S&M (Steve and Maria) persona libre de convencionalismos


Fan of edgeplay.co.uk

(in reply to cpK69)
Profile   Post #: 26
RE: Is submission that cheap ? - 4/13/2009 11:04:17 AM   
allthatjaz


Posts: 2878
Joined: 8/20/2008
Status: offline

quote:

ORIGINAL: Padriag

quote:

ORIGINAL: allthatjaz

There have been a number of postings recently where a select few dominant guys give the impression that if a sub can't do this, that or the other, one should get rid of them, even if that falls within a relationship.
This surely means that submission comes before anything else and takes absolute precedence.
Its like saying 'ya know what? the woman is an amazing conversationalist, she's intelligent, deep, thoughtful, caring, kinky,loving, understanding but she can't polish my shoes right and therefore she has to go'.
When I look at these posts I can't help but shake my head at the shallowness. It gives submission no depth and appears to me that these people are just playing silly games and are not looking for anything deeper than an Gucci handbag.

Am I alone with these thoughts or do others feel like me?

That's rather hard to answer since you've given no specific examples.  I don't particularly recall anyone suggesting kicking a submissive to the curb because they can't properly lick a boot to suit someone.

On the other hand, again since we have no specific examples... who's to say the submissive is "an amazing conversationalist, she's intelligent, deep, thoughtful, caring, kinky,loving.." all that.  If she's that devoted, surely she could learn to lick a boot or what have you.

There are also those who might ask... do you consider dominance that cheaply?  That it can be had by submissives regardless of disobedience or inability to serve?

As has already been said, people have needs in relationships... if those needs aren't being met they can either try to find a compromise or they can get out.  Well I suppose they could stay and be miserable, but I don't generally advocate unhealthy choices.  People have an amazing range of needs... for some various kinks are a need.  If that needs isn't being met, they're just not going to be happy.  Are you suggesting a dominant give up their happiness to give a submissive a home?   When did dominants become a charity?

Personally, I don't advocate kicking anyone to the curb (dominant or submissive) over trivial things.  People do need to keep their priorities in order... if a submissive can't lick a boot just so... or what ever it is... and its not an important issue to either the dominant or the relationship dynamic... then absolutely it ought to be compromised on.  On the other hand if a submissive is unable to serve as expected in a number of areas, that's a different matter... sometimes two people just aren't a good match... and no matter how much you might care about them it isn't going to change the fact that you don't fit well together.  Sometimes you have to care enough about someone to let them go so they can find a better match.  Been there, done that.  I don't view submissives as something cheaply had (well, not all of them... there are some that pretty much throw themselves out there...) nor do I view dominance as something cheaply given either (again, with some notable exceptions).

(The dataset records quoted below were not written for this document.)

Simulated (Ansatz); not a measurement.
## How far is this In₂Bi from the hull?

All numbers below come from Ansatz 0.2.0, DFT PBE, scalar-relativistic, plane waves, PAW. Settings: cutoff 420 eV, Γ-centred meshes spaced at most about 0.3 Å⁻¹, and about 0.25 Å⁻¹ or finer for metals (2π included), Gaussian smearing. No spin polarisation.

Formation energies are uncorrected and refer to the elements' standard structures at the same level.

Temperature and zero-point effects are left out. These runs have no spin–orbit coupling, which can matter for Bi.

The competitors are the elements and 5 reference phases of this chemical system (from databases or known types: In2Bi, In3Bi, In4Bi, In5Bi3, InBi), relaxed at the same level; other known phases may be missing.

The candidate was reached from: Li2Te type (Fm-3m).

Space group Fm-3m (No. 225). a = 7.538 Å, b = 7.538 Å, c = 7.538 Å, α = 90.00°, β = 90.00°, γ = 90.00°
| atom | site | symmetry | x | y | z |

I don't think it would be fair to pin point an example and I don't think specifics are all that important, though if they are to you then I apologize.
As far as saying the said sub could be an amazing conversationalist and so on and so on, that two is an example of what may pull a good relationship together as a bunch of positives. The question I should of asked on that particular line is, does a negative submissive trait outweigh everything else that's good? She is still a submissive at the end of the day but perhaps one that is struggling with a few things. For some she will make up for that with all her other good attributes that bring value to the relationship but for others the simple requirements that remain (for whatever reason) unfulfilled, is enough to terminate the arrangement.

As far as the question about considering dominance cheaply. That's a whole new topic.

I am not suggesting that a dominant keeps a submissive through pity or that either party should live in an unhappy household.
I am asking if more than just submission is valued in a relationship and to that question I have had some good answers that make a lot of sense.




_____________________________

S&M (Steve and Maria) persona libre de convencionalismos


Fan of edgeplay.co.uk

(in reply to Padriag)
Profile   Post #: 27
RE: Is submission that cheap ? - 4/13/2009 11:07:19 AM   
LaTigresse


Posts: 26123
Joined: 1/15/2006
Status: offline
quote:

ORIGINAL: subtee

From shallow question to kinky bunch in 3 posts...LOVE it


And yanno, I couldn't think of two cooler people to be a part of a triad with.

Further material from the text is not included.